I have to confess, I find parts of the "Mormon quirky film" genre to be better done than the Sundance leftist genre; however, I can only take so much blatant propaganda before running screaming from the theater.

Scott Hinrichs said...

Interesting insights, all. The mega corps can rage against the advent of the new market and may have some temporary success in doing so. But they cannot ultimately stop an idea whose time has come. They will not go away, but their influence will diminish.

I both agree and disagree with DL that the general quality of content on the 200+ channels today is worse than what we had on 3-4 channels 40 years ago. Some stuff is undeniably better than anything we had access to back then. But I can't really speak to many of the genres out there. For example, I haven't watched sit-coms for many years, so I couldn't tell you if today's sit-coms are better than, say, Green Acres or the Beverly Hillbillies. Come to think of it, I quit watching sit-coms even before I started having kids because they left me feeling degraded rather than entertained.

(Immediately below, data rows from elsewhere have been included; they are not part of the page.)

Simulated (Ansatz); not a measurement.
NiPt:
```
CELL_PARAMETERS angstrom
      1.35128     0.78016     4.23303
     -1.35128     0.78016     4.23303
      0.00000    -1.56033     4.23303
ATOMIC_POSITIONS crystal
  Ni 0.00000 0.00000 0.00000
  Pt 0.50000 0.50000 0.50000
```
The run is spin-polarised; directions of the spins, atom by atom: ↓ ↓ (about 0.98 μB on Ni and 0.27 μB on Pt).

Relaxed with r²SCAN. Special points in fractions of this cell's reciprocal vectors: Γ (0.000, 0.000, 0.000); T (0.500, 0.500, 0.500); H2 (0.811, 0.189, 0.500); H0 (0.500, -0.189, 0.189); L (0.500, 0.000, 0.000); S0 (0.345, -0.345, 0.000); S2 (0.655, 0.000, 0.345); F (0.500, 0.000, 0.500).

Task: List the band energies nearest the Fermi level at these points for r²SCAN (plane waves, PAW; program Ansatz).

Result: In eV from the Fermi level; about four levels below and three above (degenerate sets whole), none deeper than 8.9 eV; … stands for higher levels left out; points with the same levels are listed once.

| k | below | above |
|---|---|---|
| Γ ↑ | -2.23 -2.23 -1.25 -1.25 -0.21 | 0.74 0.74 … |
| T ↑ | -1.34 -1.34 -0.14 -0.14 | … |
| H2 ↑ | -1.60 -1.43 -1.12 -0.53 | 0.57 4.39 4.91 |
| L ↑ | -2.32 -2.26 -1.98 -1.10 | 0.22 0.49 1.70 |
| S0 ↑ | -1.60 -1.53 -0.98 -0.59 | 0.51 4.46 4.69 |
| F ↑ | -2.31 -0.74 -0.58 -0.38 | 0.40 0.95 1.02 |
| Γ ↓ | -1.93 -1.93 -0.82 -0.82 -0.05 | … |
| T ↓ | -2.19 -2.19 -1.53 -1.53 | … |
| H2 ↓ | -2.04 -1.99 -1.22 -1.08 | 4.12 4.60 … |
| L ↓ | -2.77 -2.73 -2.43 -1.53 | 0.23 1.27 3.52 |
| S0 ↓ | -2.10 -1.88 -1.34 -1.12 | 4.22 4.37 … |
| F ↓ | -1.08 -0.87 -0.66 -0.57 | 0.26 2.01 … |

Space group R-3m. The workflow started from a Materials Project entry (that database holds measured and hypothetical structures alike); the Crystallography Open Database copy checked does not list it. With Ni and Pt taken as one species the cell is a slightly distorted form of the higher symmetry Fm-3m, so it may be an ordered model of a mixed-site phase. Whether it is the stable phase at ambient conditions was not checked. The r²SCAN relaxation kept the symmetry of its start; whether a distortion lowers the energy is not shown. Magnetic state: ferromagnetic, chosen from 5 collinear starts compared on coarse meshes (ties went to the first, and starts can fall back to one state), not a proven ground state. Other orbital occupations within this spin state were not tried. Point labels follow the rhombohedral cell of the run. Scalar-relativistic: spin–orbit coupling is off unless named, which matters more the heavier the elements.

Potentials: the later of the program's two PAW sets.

There has been much discussion about the Mormon comedy film category, but there has apparently been decreasing audiences of these films. Even the guys that made the Singles Ward lament that each of their subsequent films has produced less box office income. People aren't willing to spend their limited entertainment budget on $8 tickets (plus concessions) to a film that comes across as a carbon copy of the same slapstick + propoganda that they have already had their fill of.